Kenneth Starr says he shouldn't have been involved in Lewinsky case
Associated Press
 
SANTA BARBARA, Calif. (AP) - Kenneth Starr says he never should have led the investigation that resulted in the impeachment of former President Bill Clinton.

The former independent counsel, now dean of the Pepperdine University law school, says "the most fundamental thing that could have been done differently" was for somebody else to have investigated Clinton's statements under oath denying he had an affair with White House intern Monica Lewinsky.

Starr said his role in a yearslong investigation of Clinton should have focused instead on Clinton's role in the failed Arkansas land deal known as Whitewater.

"There was a sense on the part of the country that my (Lewinsky) effort was an effort somehow to expand the (Whitewater) investigation, when it was separate," he told the Santa Barbara News-Press following a speech on Wednesday.

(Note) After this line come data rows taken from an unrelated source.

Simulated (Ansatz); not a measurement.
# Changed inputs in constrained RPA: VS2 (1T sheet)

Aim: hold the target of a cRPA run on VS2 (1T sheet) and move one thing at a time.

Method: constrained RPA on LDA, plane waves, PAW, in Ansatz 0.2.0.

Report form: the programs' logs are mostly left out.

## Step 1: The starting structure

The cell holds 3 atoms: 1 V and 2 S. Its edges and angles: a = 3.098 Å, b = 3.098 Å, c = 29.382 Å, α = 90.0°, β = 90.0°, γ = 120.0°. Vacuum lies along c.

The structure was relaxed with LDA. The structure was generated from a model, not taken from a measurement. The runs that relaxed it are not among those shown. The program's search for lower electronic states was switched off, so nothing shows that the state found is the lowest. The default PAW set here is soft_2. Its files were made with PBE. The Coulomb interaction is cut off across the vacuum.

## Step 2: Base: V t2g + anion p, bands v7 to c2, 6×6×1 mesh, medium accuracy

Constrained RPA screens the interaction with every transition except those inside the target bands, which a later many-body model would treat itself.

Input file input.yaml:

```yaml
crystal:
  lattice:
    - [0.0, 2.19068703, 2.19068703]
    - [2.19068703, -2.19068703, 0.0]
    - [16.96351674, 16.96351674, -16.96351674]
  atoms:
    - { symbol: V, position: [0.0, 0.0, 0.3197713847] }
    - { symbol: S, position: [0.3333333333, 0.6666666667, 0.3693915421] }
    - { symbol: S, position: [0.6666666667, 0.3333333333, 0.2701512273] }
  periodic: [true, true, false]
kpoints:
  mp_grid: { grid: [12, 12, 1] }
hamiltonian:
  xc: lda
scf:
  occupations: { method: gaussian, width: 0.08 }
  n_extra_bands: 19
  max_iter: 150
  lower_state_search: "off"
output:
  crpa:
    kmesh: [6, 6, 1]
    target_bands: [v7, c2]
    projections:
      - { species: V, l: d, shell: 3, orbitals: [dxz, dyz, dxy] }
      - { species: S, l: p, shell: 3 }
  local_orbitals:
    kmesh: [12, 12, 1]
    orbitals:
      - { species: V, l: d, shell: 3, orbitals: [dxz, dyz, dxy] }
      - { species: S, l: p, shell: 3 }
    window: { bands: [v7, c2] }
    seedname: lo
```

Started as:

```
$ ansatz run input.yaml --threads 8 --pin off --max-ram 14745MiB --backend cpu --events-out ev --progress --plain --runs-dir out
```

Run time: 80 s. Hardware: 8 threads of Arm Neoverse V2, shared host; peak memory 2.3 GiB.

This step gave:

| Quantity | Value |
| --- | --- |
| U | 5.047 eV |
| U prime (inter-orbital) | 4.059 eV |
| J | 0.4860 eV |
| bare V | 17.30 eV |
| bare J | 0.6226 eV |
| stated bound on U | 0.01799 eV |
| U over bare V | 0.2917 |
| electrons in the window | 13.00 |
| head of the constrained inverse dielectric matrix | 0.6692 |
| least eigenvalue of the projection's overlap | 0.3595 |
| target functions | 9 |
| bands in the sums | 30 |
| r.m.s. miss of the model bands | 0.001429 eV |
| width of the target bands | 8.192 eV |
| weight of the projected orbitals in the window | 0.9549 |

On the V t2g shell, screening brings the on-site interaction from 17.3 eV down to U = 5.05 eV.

Clinton has accused Starr of running a partisan, Republican effort to ruin his presidency. Starr, however, defended the integrity of the investigation.

"It reinforced the proposition that all of us are subject to the law, no matter how high our station," he said. "The facts are the facts."

At his 1999 impeachment trial, Clinton was acquitted by the Senate of perjury and obstruction of justice. The Whitewater case ended with the conviction of Arkansas Gov. Jim Guy Tucker and two of Clinton's former business partners for fraud and conspiracy. Clinton was never charged.